Why SEBI Is Doing This—And Why It Matters
This isn’t a case of regulation for regulation’s sake. SEBI’s decisions stem from its March 2025 internal review of appointment and transition practices across MIIs. What emerged was a clear need for:
- Stronger checks around director movement
- A more robust governance framework
- Reduced risk of conflicts of interest
- Greater transparency during leadership transitions
The logic is simple. Market institutions must be run by people who are—and are seen to be—independent, neutral, and serving the broader financial system, not narrow institutional or personal interests.
The Bigger Picture: What This Means for Indian Markets
These changes may not make headlines like IPOs or monetary policy decisions do, but their impact is just as significant. MIIs serve as the plumbing of India’s financial system. If they aren’t managed with the utmost care and independence, trust erodes—and with it, the confidence of global investors and domestic stakeholders alike.

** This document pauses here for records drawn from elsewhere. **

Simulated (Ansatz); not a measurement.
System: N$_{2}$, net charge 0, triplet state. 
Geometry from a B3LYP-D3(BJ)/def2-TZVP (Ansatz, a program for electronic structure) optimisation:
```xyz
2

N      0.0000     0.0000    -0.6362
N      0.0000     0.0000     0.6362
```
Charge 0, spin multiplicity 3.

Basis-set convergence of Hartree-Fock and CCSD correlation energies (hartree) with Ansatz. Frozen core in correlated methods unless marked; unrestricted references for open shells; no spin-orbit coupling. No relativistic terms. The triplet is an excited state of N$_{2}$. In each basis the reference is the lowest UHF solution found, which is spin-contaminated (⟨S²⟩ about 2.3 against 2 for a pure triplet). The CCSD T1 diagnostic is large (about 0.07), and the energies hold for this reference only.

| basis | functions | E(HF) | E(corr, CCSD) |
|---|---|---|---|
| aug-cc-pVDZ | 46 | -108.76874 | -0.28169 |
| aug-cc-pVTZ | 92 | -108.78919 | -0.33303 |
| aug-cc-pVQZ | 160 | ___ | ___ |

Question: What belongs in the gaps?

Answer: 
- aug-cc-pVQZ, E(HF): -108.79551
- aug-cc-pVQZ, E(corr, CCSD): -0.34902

By locking in cooling-off periods and inserting regulatory approval as a gatekeeper for new appointments, SEBI is sending a quiet but firm message: governance in financial infrastructure isn’t negotiable.
Final Word
In a time when market credibility is under constant scrutiny, SEBI’s new rules are both timely and necessary. They don’t just plug gaps—they elevate expectations. For directors, brokers, and investors alike, the message is clear: integrity at the top matters, and transitions between powerful institutions must be earned, not assumed.